What an interviewer expects you to nail down before drawing a single box.
GET /api/v1/foryou?cursor={cursor}&limit=10 → { videos[], next_cursor }POST /api/v1/videos { upload_id, caption } → { video_id, status: 'processing' }POST /api/v1/events { video_id, type, watch_ms } → 202Open TikTok and the very first video already feels chosen for you, and so does the next one, and the one after that. There is no follow graph deciding what you see. A ranking model picks each clip from the entire catalog based on what you have watched, liked, and skipped. The surprising part is that almost none of that machine learning happens while you scroll. The scroll itself is a fast lookup, and that split is what makes the feed feel instant.
Here is the whole thing in plain steps. When you open the app, the Feed Service grabs a list of video ids that were already picked for you and stored in Cassandra, then fills in the metadata and hands back a batch. Your client immediately starts pulling those video bytes from a CDN, and it prefetches the next two or three clips so the next swipe never shows a spinner. Meanwhile every view, like, and watch-time signal you produce gets fired off to Kafka.
The heavy work runs on its own clock. A Ranking Worker wakes up every few minutes, reads your recent activity off the Kafka stream, runs the ML model, and writes a fresh candidate list back to the store. By the time you scroll again, new picks are waiting. This is the same idea as a kitchen that preps ingredients before the dinner rush instead of starting from raw vegetables when each order arrives, so the line stays fast even when it is busy.

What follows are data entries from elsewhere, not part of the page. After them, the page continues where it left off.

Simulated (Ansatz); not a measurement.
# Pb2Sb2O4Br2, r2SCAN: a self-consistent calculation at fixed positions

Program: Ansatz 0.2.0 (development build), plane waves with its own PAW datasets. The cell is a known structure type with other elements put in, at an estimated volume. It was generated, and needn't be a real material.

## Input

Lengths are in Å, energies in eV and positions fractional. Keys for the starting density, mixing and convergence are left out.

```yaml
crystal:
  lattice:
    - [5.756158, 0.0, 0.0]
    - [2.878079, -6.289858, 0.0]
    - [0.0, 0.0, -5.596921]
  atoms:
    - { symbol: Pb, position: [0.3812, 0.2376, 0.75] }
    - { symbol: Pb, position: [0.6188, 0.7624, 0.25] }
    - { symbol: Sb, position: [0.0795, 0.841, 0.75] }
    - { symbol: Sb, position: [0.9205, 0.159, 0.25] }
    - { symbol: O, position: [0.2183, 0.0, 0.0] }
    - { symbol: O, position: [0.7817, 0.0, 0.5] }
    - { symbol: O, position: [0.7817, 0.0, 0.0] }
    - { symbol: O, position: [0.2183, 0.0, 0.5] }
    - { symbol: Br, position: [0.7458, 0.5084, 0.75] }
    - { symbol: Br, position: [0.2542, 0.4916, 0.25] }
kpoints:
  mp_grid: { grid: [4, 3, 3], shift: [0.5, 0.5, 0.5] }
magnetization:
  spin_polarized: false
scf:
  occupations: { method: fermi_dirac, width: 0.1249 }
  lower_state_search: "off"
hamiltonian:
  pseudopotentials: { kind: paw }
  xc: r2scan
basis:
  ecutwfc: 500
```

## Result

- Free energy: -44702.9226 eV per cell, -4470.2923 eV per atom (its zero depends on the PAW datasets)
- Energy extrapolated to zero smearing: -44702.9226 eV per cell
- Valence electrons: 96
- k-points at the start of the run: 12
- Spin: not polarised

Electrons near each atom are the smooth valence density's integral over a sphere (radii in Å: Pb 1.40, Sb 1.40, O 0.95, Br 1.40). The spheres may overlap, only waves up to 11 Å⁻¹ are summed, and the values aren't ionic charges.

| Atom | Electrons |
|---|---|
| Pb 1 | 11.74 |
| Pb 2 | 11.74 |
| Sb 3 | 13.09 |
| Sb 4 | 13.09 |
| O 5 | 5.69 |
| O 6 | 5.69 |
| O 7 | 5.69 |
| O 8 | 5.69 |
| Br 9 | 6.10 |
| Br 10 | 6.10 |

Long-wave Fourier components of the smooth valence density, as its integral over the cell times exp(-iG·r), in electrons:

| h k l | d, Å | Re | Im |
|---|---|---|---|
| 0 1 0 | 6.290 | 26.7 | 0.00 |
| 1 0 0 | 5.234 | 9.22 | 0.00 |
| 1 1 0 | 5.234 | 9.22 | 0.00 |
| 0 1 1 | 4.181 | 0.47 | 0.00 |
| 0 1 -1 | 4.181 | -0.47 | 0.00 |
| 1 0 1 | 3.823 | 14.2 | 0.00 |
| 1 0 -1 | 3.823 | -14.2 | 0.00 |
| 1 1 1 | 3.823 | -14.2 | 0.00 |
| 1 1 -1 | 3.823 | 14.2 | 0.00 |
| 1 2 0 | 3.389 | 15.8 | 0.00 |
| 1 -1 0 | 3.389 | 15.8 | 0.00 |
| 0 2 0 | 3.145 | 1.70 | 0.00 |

Uploads follow the same decoupling. When a creator posts, the Upload Service stores the raw file, drops a job on Kafka, and returns right away, so the upload feels instant even though a Transcode Worker spends minutes turning the video into about five bitrate variants for adaptive playback. The lesson TikTok teaches is the split between heavy offline ranking and a light online serving path, plus how a single event log can feed both a recommendation pipeline and a transcoding pipeline at billions of events a day.